And What Is Not There Is Always More Than There.
Economists who predicted the 2008 global meltdown say the world economy is in danger once again.
The beginnings of another financial crisis are already in motion - and it will be worse than the global meltdown of 2008.
That's the opinion of one of the select band of economists who predicted the 2008 economic collapse, which started with the bankruptcy of Lehman Brothers bank a decade ago and ended up affecting every country in the world.
Ann Pettifor predicted that crisis in 2006, more than two years before it actually struck. Now she thinks the global economy is in danger once more thanks to huge corporate debt, and the prospect of rising interest rates in the United States.
Global debt is now more than three times the level of global GDP. "So naturally it is not going to be repaid, and naturally there is going to come a point when that debt triggers the next crisis. And, for me, that trigger is going to be high rates of interest," she said.
"We're seeing that companies who borrowed too much money at very low rates of interest are now finding the value of their collateral falling. Their debt is rising and the interest on that debt is rising too."
What's more, she thinks the process has already started.
She said the US Federal Reserve's decision to wind back its support for the economy, and reverse its programme of quantitative easing, has already laid the ground for the next crisis. "In Argentina and Turkey, they are already facing a crisis as a result of the Fed's decision to diffuse the bomb that is QE, and to increase interest rates," she said. "Those decisions have both served to strengthen the dollar, which has hurt their economies."
She said: "I think it will be worse than the last crisis because we don't have the tools. It will be really difficult to start pumping out quantitative easing, buying back all those assets.
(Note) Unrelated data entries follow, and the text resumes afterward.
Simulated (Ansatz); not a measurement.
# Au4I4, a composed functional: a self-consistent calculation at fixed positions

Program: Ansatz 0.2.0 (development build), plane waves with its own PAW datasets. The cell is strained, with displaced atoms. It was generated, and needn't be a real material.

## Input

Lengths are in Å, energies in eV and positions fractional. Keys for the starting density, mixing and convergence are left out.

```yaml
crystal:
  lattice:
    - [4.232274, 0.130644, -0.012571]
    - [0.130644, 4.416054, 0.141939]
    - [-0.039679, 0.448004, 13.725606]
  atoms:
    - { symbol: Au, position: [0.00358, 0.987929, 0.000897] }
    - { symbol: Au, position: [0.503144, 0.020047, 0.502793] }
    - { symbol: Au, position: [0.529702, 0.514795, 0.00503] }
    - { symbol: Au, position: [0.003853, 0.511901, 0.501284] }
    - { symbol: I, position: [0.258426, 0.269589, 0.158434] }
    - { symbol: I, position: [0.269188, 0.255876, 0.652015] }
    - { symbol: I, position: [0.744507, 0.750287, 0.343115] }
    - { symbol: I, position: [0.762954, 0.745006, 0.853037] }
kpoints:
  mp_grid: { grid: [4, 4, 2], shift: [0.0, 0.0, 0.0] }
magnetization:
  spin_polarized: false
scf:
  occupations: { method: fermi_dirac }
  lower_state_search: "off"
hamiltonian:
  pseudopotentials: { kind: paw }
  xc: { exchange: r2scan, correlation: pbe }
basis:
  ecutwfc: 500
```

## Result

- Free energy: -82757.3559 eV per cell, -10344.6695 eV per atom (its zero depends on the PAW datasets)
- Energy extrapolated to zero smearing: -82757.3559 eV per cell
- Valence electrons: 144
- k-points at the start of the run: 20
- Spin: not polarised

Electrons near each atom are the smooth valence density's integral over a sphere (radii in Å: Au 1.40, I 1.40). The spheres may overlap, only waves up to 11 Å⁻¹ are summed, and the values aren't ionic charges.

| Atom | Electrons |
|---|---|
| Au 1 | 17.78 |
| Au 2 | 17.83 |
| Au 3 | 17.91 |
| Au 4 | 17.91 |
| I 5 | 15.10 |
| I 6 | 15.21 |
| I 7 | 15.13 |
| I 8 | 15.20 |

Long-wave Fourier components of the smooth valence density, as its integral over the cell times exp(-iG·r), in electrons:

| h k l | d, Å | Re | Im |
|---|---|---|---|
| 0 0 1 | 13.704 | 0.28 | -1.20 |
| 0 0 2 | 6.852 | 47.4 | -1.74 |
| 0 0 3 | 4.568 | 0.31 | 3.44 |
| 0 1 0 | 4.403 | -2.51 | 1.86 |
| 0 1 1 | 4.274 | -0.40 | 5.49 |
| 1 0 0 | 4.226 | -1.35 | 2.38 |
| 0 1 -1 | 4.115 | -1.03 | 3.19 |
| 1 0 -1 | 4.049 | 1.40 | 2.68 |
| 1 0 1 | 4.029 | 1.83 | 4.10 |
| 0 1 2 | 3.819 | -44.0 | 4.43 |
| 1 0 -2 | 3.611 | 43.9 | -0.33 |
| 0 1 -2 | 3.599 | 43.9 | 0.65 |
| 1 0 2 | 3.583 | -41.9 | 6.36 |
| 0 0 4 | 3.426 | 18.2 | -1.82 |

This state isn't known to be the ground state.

Her warning is echoed by others. In an exclusive interview, Tom Russo, former managing director of Lehman Brothers said "the seeds of the next crisis are probably already being watered right now".
He puts the blame on leverage, a measure of corporate debt. "I think it's probably going to be the same fundamental issue of leverage that we had 10 years ago," he said. "We keep on promising things to people without the means to pay for it. It will just become harder and harder to deal with it."
Stuart Plesser, a senior director at the rating agency Standard & Poor's, is one of the most respected banking analysts in America. He said: "There are single B [a low credit rating] companies who are borrowing a lot of money, because rates are low.
"They have borrowed pretty significantly and so, if they don't have a really viable business, or business is impacted by something in the economy, or if rates go up, then the concern is this - can these companies, that have borrowed so much, really have the werewithal to pay back the debt they took on?"